Speaking on Sky News, he added: “This is Vladimir Putin’s war, the Kremlin’s war against Ukraine. It is not the Russian people’s. We have to make sure that we can appeal to the Russian people to bring an end to this.”

In their latest intelligence briefing, British defence chiefs said Ukrainian forces were “repulsing” Mr Putin’s attempts to seize the city of Mariupol despite “heavy fighting”, shelling and air strikes which have destroyed swathes of the city.

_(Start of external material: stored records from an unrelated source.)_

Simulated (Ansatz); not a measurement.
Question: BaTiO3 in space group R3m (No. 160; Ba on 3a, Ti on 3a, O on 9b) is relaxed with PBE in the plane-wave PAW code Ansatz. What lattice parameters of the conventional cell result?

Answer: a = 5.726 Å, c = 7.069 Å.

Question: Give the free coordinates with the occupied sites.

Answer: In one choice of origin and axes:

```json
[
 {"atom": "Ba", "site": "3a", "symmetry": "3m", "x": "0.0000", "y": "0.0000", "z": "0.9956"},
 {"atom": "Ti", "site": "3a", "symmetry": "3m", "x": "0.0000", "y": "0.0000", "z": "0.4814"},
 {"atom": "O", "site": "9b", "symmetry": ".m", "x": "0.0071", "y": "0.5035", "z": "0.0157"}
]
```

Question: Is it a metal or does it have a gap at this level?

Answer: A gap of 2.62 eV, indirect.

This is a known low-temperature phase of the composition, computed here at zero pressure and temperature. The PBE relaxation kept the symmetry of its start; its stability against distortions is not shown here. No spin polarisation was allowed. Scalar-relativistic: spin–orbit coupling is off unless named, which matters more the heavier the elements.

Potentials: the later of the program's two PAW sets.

They said that Russian forces, on Day 27 of the invasion, were “largely stalled” in other parts of Ukraine, with one unconfirmed report putting the Russian military death toll already close to 10,000, citing defence sources in Moscow. In other key developments today:

Ukraine’s president Volodymyr Zelensky accused Mr Putin’s forces of blockading cities to create a “humanitarian catastrophe” with the aim of forcing people to surrender. He and civic chiefs in Mariupol rejected a 5am ultimatum yesterday for people to lay down their weapons and leave the city or face military tribunals.

Ukraine’s military warned of more indiscriminate Russian shelling on towns and cities from bogged-down Russian troops.

With children reported to be dying of dehydration in Mariupol, which has been cut off from water supplies and electricity, Ukraine’s deputy prime minister, Iryna Vereshchuk, pleaded with Russia to open humanitarian corridors out of the city.

She also said Russia’s armed forces were preventing humanitarian supplies reaching residents of the southern city of Kherson. Russia has repeatedly denied bombing civilian areas since invading Ukraine on February 24, a claim which flies in the face of the reality on the ground.

Russian war ships have started shelling the outskirts of Odesa, as part of an operation to cut Ukrainians off from the Black Sea.

The eastern city of Kharkiv was reported to have come under increased artillery fire overnight.

Civic chiefs in the Zaporizhzhia region said buses evacuating civilians from frontline areas were hit by shelling yesterday and four children were wounded.

In an address overnight, Mr Zelensky highlighted the death of Boris Romanchenko, a 96-year-old survivor of Nazi concentration camps, killed in his flat by shelling in Kharkiv. Mr Zelensky said: “He was killed by a Russian strike, which hit an ordinary Kharkiv multi-storey building. With each day of this war, it becomes more obvious what ‘denazification’ means to them.” Ukraine’s defence ministry said on Twitter that in killing Mr Romanchenko “Putin managed to ‘accomplish’ what even Hitler couldn’t.”

Mr Biden said only India among fellow Quad allies — the United States, Japan and Australia — had shown itself to be “somewhat shaky” in its response to Russia over the invasion of Ukraine.

Boris Johnson is “desperate” to visit Ukraine to “see what’s going on on the ground,” said Cabinet minister Oliver Dowden, but security officials are said to be concerned about any trip to Kyiv for talks with Mr Zelensky.

Mr Zelensky said Russian troops were preventing supplies from reaching surrounded cities in the centre and south-east of the country.

“This is a totally deliberate tactic,” he said in his night-time video address to the nation, filmed outside in Kyiv.

He said more than 9,000 people were able to leave besieged Mariupol in the past day, and in all more than 180,000 have been able to flee through humanitarian corridors.

Mr Biden is due to travel to Europe this week for meetings with allied leaders, including at a Nato summit in Brussels, to discuss even tighter sanctions on Russia.